Lest(er) I Forget…

While The Running Jumping & Standing Still Film did not seem to me to be a direct visual antecedent to Monty Python’s Flying Circus, I have found direct evidence to the contrary: Terry Gilliam cites the film as inspiration for his animation storytelling methodology in FilmCraft: Directing (2012).  And on Spike Milligan’s death on 27 February 2002, he reiterated his debt to Milligan’s aesthetic.  In that second link are other tributes to Milligan by Pythons and other British comedians.  And while I claimed that Gilliam wouldn’t have been raised on The Goon Show and wouldn’t have found it to be an influence, Milligan’s work clearly was wider than that.

And there are many blog entries, as well as IMDB and Letterboxd comments, that point a direct line of succession between TRJ&SSF and Python.  I still feel that while Milligan was an influence, Lester’s take on the Beatles was more of an influence on The Monkees, which in turn affected all filmmaking, and that the visuals on TRJ&SSF — despite being dismissively compared to Python as both being from “wacky goofballs in a field” school of filmic composition by TVTropes — weren’t a particular influence. However, I am swayed by the end of this article which claims that the stream-of-consciousness narrative of TRJ&SSF, in addition to influencing Gilliam, would have been an influence on the way the Pythons shaped their episodes and had the disparate sketches merge one into the other over the course of an episode.

Whether TRJ&SSF is truly attributable to Milligan is a debate for experts beyond my ken.  In the podcast, I gave credit in the film to director Richard Lester, as I felt that the film was in the same vein as the work he’d done in both A Hard Day’s Night and The Knack… and How to Get It, films I had revisited just before recording due to availability in a mini-auteur package on the Criterion Channel.  However, this recounting of the filming process of TRJ&tc. very much makes it sound like both the brainchild and birth parent of the film is Peter Sellars.

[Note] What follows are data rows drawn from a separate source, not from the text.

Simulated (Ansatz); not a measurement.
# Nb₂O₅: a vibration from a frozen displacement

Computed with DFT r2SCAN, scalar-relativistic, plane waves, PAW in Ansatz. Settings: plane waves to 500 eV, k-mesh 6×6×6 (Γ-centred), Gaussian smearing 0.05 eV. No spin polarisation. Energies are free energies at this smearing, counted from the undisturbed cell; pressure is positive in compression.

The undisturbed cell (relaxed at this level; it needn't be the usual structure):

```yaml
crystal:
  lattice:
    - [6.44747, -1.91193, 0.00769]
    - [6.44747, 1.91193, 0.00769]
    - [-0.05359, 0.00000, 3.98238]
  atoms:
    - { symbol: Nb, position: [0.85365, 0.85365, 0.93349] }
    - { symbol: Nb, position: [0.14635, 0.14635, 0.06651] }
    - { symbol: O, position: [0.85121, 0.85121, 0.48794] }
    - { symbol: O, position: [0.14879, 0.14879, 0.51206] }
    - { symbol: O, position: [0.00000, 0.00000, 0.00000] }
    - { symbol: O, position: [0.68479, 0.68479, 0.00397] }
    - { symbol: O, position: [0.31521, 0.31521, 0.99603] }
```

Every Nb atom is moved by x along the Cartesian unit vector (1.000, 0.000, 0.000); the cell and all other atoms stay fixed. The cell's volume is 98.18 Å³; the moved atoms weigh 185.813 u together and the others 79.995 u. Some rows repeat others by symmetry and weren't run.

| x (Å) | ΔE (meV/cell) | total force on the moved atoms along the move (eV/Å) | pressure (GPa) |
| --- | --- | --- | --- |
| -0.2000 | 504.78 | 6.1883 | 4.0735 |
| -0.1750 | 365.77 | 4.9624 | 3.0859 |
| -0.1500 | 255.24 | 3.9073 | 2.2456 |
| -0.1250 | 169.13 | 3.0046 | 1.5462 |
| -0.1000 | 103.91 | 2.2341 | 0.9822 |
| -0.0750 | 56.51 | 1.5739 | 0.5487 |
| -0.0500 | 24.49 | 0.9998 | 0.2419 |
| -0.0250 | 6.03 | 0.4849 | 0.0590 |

Since the recording of the podcast, the short has sun-setted from the Criterion Channel, but a low-resolution version of the film is still available from those helpful scamps over at, as we like to call it at the end of each episode, the Archive.org community.  Where, as in the animated GIF in this blog entry, you will clearly see that while it may not have particularly influenced the Flying Circus, it was very much homaged in the visual staging of the “Political Peasant” sketch in Monty Python and the Holy Grail.